Gallo presents Steve Jobs as an example because of his meticulousness. Jobs spends several hours practicing the sales pitch’s every aspect, right down to how much lighting to use for showing his products.

Similarly, a skilled presenter notes his pitch’s every detail and how they’ll work during the actual show date. This lets you plan how your deck work, including your speech’s timing, for an effortless sales pitch.

Properly Using Feedback

Do the pitch rehearsal with your team, supervisor or even in front of a mirror.

If you have someone or something to help spot your errors, take note of your mistakes and avoid doing them during the actual pitch.

Note if there were likable things you did (ex. building rapport with the audience, poking good-natured fun at yourself) that you can repeat.

Sales strategist Marc Wayshak suggests that another effective way of getting feedback would be to ask prospects what works for them or what doesn’t. This won’t diminish your credibility. In fact, it will make you seem even more determined to connect with them and understand their needs.

Continuous Improvement

As simple as this sounds, improving yourself can take years. Practice is essential to a sales pitch, especially if you want to sound spontaneous.

Over the course of your career, improve yourself by studying both your performance and your audience’s feedback.
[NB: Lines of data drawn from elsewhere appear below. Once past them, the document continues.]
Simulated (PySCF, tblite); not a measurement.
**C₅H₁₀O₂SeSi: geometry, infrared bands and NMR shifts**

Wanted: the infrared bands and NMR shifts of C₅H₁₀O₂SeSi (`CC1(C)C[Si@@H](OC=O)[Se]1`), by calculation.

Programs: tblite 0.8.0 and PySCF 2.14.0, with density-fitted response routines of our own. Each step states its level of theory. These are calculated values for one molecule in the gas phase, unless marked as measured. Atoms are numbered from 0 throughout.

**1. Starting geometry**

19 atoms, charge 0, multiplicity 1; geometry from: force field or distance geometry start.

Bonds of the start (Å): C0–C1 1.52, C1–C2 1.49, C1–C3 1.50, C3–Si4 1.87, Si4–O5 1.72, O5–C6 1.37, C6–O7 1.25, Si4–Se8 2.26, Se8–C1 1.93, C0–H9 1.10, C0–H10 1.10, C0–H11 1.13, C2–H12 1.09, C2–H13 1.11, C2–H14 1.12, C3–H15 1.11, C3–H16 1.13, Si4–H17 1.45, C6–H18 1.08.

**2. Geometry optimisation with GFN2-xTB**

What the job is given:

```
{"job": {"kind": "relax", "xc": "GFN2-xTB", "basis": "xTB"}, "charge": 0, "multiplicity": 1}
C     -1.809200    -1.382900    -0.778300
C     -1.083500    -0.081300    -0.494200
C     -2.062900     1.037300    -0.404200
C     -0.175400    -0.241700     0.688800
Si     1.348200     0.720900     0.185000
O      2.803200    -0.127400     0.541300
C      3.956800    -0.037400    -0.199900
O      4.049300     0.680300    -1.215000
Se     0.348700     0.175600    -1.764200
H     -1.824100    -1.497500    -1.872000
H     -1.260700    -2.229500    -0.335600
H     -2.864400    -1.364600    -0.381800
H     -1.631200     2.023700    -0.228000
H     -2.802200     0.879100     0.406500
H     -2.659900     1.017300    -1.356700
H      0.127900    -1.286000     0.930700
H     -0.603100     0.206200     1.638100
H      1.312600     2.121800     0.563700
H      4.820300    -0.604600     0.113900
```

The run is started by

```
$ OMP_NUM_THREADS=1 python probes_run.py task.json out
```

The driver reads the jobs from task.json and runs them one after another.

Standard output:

Combined with rigorous deliberative practice, you’ll eventually define and improve your mix of personal pitch techniques, letting you sell better than you ever could before.

The Bottom Line

Practice everything, down to the tiniest detail. If you’re as passionate about giving a pitch as Steve Jobs and the top TED speakers are, rehearse, rehearse, rehearse.

Learn from your mistakes and strengths to reach your fullest potential as a presenter.

Once you’ve honed your skills, work with a pitch deck design specialist to give you the right selling tools!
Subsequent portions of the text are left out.